Firebase Firestore Composite Index Limit of 200

888 views
Skip to first unread message

jeffreysoboe

unread,
Apr 27, 2018, 10:07:44 AM4/27/18
to Firebase Google Group
Hi group,

I have loved working with Firestore so far, but now, deep into my project, I am worried about Composite Index Limit of 200, and whether or not I will be hitting that.

Can someone clarify what this means?

For example, let's say that I have an app with thousands of users.   Each user wants the ability to sort through his posts.  

He can order them by topic, and then they would appear in order of date_created.  Or by emoji, and they would appear by date_created.

Would this then actually create thousands of composite indexes, because they happen in sub collections of the users?

Take a look at the example below:

Users:
      {user_id}
           username:  {George}
           posts:
                date_created:    {date}
                length:  {length}
                emoji:   {emoji}
                topic:   {topic}

So I would do create the query like this, in Android:

Query query = fsDB.collection("Users").document("userID").collection("posts").orderBy("topic").orderBy("date_created");

Now, ordering on 2 fields requires a composite index, so in the Firebase Console I would need to create an index on "posts", with the fields "topic" and "date_created".

Would that created index count as just ONE composite index?  Or would it be multiplied by the number of Users I have?  
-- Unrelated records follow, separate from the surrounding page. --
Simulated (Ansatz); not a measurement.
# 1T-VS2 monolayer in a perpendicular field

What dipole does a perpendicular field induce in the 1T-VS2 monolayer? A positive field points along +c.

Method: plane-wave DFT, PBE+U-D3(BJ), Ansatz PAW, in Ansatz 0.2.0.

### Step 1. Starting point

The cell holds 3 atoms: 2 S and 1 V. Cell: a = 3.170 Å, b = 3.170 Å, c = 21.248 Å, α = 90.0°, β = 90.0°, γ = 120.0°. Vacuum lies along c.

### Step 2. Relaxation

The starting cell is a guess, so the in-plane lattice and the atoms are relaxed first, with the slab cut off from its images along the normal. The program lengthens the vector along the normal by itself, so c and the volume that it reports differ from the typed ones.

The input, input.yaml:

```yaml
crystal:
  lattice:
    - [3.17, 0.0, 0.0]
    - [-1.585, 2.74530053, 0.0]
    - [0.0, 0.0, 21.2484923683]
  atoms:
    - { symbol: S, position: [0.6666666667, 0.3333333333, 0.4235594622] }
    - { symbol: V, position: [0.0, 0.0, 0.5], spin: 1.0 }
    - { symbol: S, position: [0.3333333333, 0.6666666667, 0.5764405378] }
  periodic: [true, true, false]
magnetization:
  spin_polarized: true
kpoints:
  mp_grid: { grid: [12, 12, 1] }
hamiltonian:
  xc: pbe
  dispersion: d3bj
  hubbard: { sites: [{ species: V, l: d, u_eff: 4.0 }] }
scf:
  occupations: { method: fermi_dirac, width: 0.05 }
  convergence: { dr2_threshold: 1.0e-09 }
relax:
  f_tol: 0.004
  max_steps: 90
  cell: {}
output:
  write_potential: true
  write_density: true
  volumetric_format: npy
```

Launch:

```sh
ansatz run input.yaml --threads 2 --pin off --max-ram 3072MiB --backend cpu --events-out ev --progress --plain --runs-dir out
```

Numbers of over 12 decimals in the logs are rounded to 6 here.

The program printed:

If it is multiplied by the number of users I have, how could I restructure this to avoid hitting the composite index limit of 200?


Thanks so much!!

Jeff


            

Frank van Puffelen

unread,
Apr 27, 2018, 10:09:23 AM4/27/18
to Firebase Google Group

Samuel Stern

unread,
Apr 27, 2018, 11:38:12 AM4/27/18
to fireba...@googlegroups.com
Hi Jeff,

From what I can see in your example, indexes are not multiplied by the number of users. Indexes actually on depend on the collection name so all of the "posts" subcollections of your "users" documents can share the same indexes.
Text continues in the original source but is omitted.